DATA 607 Project 2 Part II

Introduction

For this section, I selected a dataset shared by Taha Malik. It contains population and Gross Domestic Product (GDP) data for the USA, China, and India across three years: 2000, 2005, and 2010. The dataset is untidy because each year has its own set of columns for population and GDP, spreading variables across columns instead of storing them in their own fields. This wide format makes it harder to analyze trends over time.

Untidy data

We manually reconstructed the dataset using tribble() to preserve its original wide format. Each country has separate columns for population and GDP in 2000, 2005, and 2010.

library(tibble)
library(ggplot2)

country_data <- tribble(~Country, ~`2000_Population`, ~`2000_GDP`, ~`2005_Population`, ~`2005_GDP`, ~`2010_Population`, ~`2010_GDP`, "USA", 282162411, 10285, 295516599, 13094, 309327143, 14964, "China", 1262645000, 1198, 1307560000, 2286, 1340910000, 6087, "India", 1053050912, 476, 1139964932, 834, 1224614327,1708)

View(country_data)

Export to csv

The dataset was saved as a .csv file. This file will be uploaded to GitHub for reproducibility and remote access

write.csv(country_data, "country_population_gdp.csv", row.names = FALSE)

Read the csv from Github

We read the CSV file directly from GitHub using read_csv(). This ensures the data source is documented and reproducible.

library(readr)

country_raw <- read_csv("https://raw.githubusercontent.com/arutam-antunish/DATA607/refs/heads/main/country_population_gdp.csv")

## Rows: 3 Columns: 7
## ── Column specification ────────────────────────────────────────────────────────
## Delimiter: ","
## chr (1): Country
## dbl (6): 2000_Population, 2000_GDP, 2005_Population, 2005_GDP, 2010_Populati...
## 
## ℹ Use `spec()` to retrieve the full column specification for this data.
## ℹ Specify the column types or set `show_col_types = FALSE` to quiet this message.

View(country_raw)

Data transformation

We transformed the dataset from wide to long format using pivot_longer() and pivot_wider(). This created a tidy table with one row per country-year, and separate columns for population and GDP. The Year column was converted to numeric for easier analysis.

library(tidyr)
library(dplyr)

## 
## Attaching package: 'dplyr'

## The following objects are masked from 'package:stats':
## 
##     filter, lag

## The following objects are masked from 'package:base':
## 
##     intersect, setdiff, setequal, union

country_tidy <- country_raw %>%
pivot_longer(cols = -Country, names_to = c("Year", "Variable"), names_sep = "_", values_to = "Value") %>% pivot_wider(names_from = Variable, values_from = Value) %>% mutate(Year = as.integer(Year))

View(country_tidy)

Analysis

With the data now tidy, we can explore GDP and population trends over time. We’ll compare GDP growth across countries, analyze population growth rates, and examine GDP per capita.

GDP growth over time

We calculated GDP growth from 2000 to 2010 for each country, both in absolute and percentage terms.

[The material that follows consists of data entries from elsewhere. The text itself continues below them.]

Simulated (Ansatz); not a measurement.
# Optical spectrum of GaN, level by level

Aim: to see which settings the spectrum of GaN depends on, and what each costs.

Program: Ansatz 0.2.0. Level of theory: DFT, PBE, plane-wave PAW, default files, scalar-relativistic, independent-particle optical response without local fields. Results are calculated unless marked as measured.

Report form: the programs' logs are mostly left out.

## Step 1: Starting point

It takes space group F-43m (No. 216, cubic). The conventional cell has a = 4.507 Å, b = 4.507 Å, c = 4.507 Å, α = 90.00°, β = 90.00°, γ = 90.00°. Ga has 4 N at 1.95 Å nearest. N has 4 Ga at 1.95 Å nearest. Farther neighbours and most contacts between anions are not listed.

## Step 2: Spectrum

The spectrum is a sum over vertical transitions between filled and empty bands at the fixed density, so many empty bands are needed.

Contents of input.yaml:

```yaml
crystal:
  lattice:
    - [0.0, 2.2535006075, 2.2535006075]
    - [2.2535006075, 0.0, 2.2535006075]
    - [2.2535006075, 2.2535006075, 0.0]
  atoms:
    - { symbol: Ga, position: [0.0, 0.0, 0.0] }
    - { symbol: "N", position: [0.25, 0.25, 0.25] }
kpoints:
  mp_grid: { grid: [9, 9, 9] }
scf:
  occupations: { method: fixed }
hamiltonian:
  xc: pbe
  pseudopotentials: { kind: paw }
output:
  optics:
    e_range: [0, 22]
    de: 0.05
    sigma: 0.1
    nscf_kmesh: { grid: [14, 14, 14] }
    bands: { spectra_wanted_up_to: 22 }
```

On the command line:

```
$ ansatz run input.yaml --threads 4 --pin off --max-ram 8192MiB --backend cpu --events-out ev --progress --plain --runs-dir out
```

gdp_growth <- country_tidy %>%
group_by(Country) %>% summarise(GDP_2000 = GDP[Year == 2000], GDP_2010 = GDP[Year == 2010],
Growth = GDP_2010 - GDP_2000,
Percent_Growth = round((Growth / GDP_2000) * 100, 1))


View(gdp_growth)

This line chart shows how GDP increased for each country over the decade.

ggplot(country_tidy, aes(x = Year, y = GDP, color = Country)) + geom_line(size = 1.2) + geom_point(size = 2) + labs(title = "GDP Growth (2000–2010)", x = "Year", y = "GDP (in billions USD)") +
theme_classic()

## Warning: Using `size` aesthetic for lines was deprecated in ggplot2 3.4.0.
## ℹ Please use `linewidth` instead.
## This warning is displayed once every 8 hours.
## Call `lifecycle::last_lifecycle_warnings()` to see where this warning was
## generated.

Population growht over time

We measured population growth over the same period to compare demographic expansion with economic growth.

pop_growth <- country_tidy %>%
group_by(Country) %>%
summarise(Pop_2000 = Population[Year == 2000],
Pop_2010 = Population[Year == 2010],
Growth = Pop_2010 - Pop_2000,
Percent_Growth = round((Growth / Pop_2000) * 100, 1))

View(pop_growth)

This chart illustrates population growth trends for each country from 2000 to 2010.

ggplot(country_tidy, aes(x = Year, y = Population, color = Country)) +
geom_line(size = 1.2) +
geom_point(size = 2) +
labs(title = "Population Growth (2000–2010)", x = "Year", y = "Population") + theme_classic()

GDP per capita trends

We calculated GDP per capita by dividing total GDP (converted to dollars) by population. This metric shows how economic output per person changed over time.

country_tidy <- country_tidy %>%
mutate(GDP_per_capita = round((GDP * 1e9) / Population, 2))

gdp_per_capita <- country_tidy %>%
select(Country, Year, GDP_per_capita)

View(gdp_per_capita)

This plot shows how GDP per capita evolved over time, reflecting economic output per person.

ggplot(country_tidy, aes(x = Year, y = GDP_per_capita, color = Country)) +
geom_line(size = 1.2) +
geom_point(size = 2) +
labs(title = "GDP Per Capita (2000–2010)",
x = "Year", y = "GDP per Capita (USD)") +
theme_classic()

Findings

China had the highest GDP growth, increasing fivefold from 2000 to 2010.
India’s GDP also grew significantly, but remained lower than China and the USA.
Population growth was fastest in India, followed by China; the USA had slower growth.
GDP per capita rose sharply in China, surpassing India and narrowing the gap with the USA.
The USA maintained the highest GDP per capita throughout the decade, despite slower overall growth.

Conclusions

We cleaned and reshaped the dataset from wide to long format, organizing it by country, year, population, and GDP. This allowed us to analyze GDP growth, population changes, and GDP per capita trends from 2000 to 2010. We found that China had the highest GDP growth, India led in population increase, and the USA maintained the highest GDP per capita.